ALEPPO, Syria — Protests in Syria’s northern city Aleppo against the Free Syrian Army highlight the waning influence of mainstream rebel groups and the rise of more disciplined and better-equipped radical Islamists.
Once a rare sight in the Syria’s second city and commercial hub, plagued since July 20 by deadly urban combat, the presence of Islamist fighters has now become increasingly felt.
“One morning I woke up and looked outside to see six armed men in black, wearing headbands and their eyes lined with kohl” in the tradition of the Prophet Mohammad, said George, a resident of the western Siryan Al Jadideh District.

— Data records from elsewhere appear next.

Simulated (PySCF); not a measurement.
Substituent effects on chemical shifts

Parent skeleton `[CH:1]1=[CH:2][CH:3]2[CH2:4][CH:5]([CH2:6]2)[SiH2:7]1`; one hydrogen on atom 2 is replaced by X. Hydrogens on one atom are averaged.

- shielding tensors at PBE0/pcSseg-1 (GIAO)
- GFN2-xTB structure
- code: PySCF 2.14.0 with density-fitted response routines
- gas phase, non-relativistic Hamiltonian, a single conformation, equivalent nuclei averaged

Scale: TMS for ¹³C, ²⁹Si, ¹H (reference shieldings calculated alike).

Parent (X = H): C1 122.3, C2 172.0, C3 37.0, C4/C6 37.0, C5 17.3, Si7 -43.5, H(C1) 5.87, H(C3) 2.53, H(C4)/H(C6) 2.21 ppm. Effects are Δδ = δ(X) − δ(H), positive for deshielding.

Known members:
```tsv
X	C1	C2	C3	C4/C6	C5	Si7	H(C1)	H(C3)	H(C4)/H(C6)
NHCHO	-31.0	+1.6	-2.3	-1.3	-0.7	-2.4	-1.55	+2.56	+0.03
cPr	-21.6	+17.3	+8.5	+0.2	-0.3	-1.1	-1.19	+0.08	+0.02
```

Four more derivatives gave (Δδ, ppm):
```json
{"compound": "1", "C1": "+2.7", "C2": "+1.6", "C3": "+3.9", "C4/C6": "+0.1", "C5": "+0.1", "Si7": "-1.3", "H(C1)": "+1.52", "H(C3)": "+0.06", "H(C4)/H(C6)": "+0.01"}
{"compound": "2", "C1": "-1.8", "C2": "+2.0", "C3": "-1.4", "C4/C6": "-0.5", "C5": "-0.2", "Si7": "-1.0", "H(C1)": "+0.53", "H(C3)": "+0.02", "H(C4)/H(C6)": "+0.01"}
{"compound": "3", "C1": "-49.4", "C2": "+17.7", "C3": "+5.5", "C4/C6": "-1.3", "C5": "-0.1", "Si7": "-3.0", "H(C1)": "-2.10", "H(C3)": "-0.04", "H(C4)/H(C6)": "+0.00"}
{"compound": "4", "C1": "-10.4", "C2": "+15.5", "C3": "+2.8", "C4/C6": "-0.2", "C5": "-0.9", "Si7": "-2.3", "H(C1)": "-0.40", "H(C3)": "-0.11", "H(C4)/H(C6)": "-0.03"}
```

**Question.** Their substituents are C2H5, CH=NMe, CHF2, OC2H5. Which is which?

Their ferocity and fighting skills have made the jihadist “Al Nusra Front the dominant force in Aleppo now”, eclipsing the Muslim Brotherhood-affiliated Liwa Al Tawhid, once the strongest brigade in the city, said another, Mustafa.
Islamist militants are known not only for their discretion, but also for their selflessness in combat, prompting protesters on Friday to urge the FSA to man the front lines instead of staying in commandeered quarters.
Maher, a former clothing shop clerk and resident of the FSA-held district of Bustan Al Qasr, took part in a recent protest against looting by rebels who he says have taken over the homes of many families who have fled the violence.
It is the radical Islamists’ low profile that residents respect the most.
“They do not approach the people,” according to Maamoun, a resident of the southern district of Kalasseh.
But it is also difficult to communicate with the fighters because “some have a different accent, and others we can’t understand at all”, he added.
Mustafa, a 37-year-old teacher, lives with his wife and five children in Bustan Al Basha, a stronghold of two jihadist groups and Liwa Al Tawhid.
“We never see them, except during rebel or army attacks,” he said. “Al Nusra and Ghuraba Al Sham show up in the neighbourhood as soon as the army attacks and then disappear once the fighting is over.”
The jihadist Al Nusra Front remains a murky organisation to outsiders, its fighters refusing to speak to reporters.
Unknown before the uprising broke out in March 2011, Al Nusra has said in videos posted to jihadist forums that it carried out most of the deadly suicide bombings in Syria, including in Aleppo, Damascus and Deir Ezzor in the east.
Its counterparts are two large jihadist groups, Ghuraba Al Sham comprising mainly Turks and fighters from former Soviet bloc countries, and Ahrar Al Sham (Free Men of Damascus), composed largely of Lebanese and Iraqis.
The quality of their weapons and access to funding also sets the jihadist groups apart from the Free Syrian Army.
“Most FSA fighters are young. Some are even teenagers and carry unsophisticated weapons,” said civil servant Abdullah, 32, who lives in the army-held Old City.
“But Al Nusra fighters are older and have modern weapons and bullet-proof vests.”
The differences in funding of the various factions was clear during the holy fasting month of Ramadan.
“Al Nusra fighters were feasting on grilled meat to break the fast at sundown, while the Free Army guys had to settle for sandwiches,” said Abdullah.
According to Hossam, a 35-year-old journalist living in the Old City, both groups engage in kidnappings.
“The rebels do it for ransom to pay their fighters and buy weapons, but Al Nusra never needs to negotiate — they kill their hostages.”
The Islamists have nevertheless found growing support, while the mainstream rebels have been accused of acting like thugs.
A telling sign of its growing authority is that Al Nusra Front often mediates in disputes between rebel groups, according to Mujahid, aged 30.
“There were clashes for one month between rebels in [the southern district of] Fardoss, until Al Nusra took control of the area and shared out the booty, mostly guns and ammunition,” he said.